So far this term, legislators have paralyzed the parliament, not with debate, but with chaotic tantrums.  In an effort to embarrass Prime Minister Manmohan Singh's Congress party, however, they've accomplished something much more dire -- they've shown that the institutions of India's government are themselves not worthy of respect, that rules are there only to be flouted, and that arbitrariness is to be valued above all.  How else can you explain the arrogant willingness to achieve nothing but waste time, when India has so many compelling problems?

Guha writes:

As this column goes to press, Parliament has been stalled for a whole week. And this is nothing new. Fully 22 per cent of the time of the 14th Lok Sabha was lost due to disruptions. Newspaper reports often flag the short-term financial costs - .17 DAYS OF PARLIAMENT DEADLOCK COST THE NATION Rs 132 CRORES. ran one headline in 2010 -but there are more serious long-term effects. These consist in the delay of the passing of bills crucial to the better functioning of government, to faster and more inclusive economic growth, and to enhancing the provision of social services.
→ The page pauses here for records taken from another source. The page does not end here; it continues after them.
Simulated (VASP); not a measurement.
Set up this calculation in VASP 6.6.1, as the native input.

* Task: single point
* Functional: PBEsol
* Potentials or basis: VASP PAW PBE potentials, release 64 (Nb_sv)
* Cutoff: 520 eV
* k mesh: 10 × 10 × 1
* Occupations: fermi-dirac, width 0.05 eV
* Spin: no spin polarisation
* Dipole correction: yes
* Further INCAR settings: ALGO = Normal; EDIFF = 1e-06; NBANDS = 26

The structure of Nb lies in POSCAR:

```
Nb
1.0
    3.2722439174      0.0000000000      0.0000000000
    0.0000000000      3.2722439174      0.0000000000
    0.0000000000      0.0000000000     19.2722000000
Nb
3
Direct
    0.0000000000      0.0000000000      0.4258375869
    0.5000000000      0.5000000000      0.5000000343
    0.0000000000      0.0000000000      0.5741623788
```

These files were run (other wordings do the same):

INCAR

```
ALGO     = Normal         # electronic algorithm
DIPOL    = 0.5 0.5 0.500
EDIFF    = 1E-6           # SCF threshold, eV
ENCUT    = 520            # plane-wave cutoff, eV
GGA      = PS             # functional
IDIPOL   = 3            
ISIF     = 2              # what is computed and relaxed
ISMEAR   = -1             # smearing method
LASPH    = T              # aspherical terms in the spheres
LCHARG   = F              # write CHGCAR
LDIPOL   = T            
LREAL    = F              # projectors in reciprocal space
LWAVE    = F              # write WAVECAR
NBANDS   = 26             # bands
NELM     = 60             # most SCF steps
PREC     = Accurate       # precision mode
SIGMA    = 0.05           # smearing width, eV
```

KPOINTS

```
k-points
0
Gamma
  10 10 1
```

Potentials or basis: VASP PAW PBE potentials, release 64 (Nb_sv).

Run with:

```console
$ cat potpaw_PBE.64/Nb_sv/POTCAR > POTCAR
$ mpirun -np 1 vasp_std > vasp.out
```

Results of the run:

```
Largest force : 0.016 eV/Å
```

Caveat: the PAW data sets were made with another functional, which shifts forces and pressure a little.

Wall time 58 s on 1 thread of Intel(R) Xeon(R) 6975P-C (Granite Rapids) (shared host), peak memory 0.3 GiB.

The culprit is unrestrained partisanism, in which the various political parties (and outside players, too) will stop at nothing -- even derailing the nation and its institutions -- for their own short-term gains.  Hence, the BJP shuts down the government because the Congress has dared to implement a policy that the BJP itself sought to implement when it was last in government.  Or the Congress excludes even a single Opposition member from talks about arguably the most important bill of recent years -- the anti-corruption ombudsman suggested by Anna Hazare.

The question is, can India's political parties pull back from the brink, and again take up the business of running the nation?  Or will they continue to see only to party business?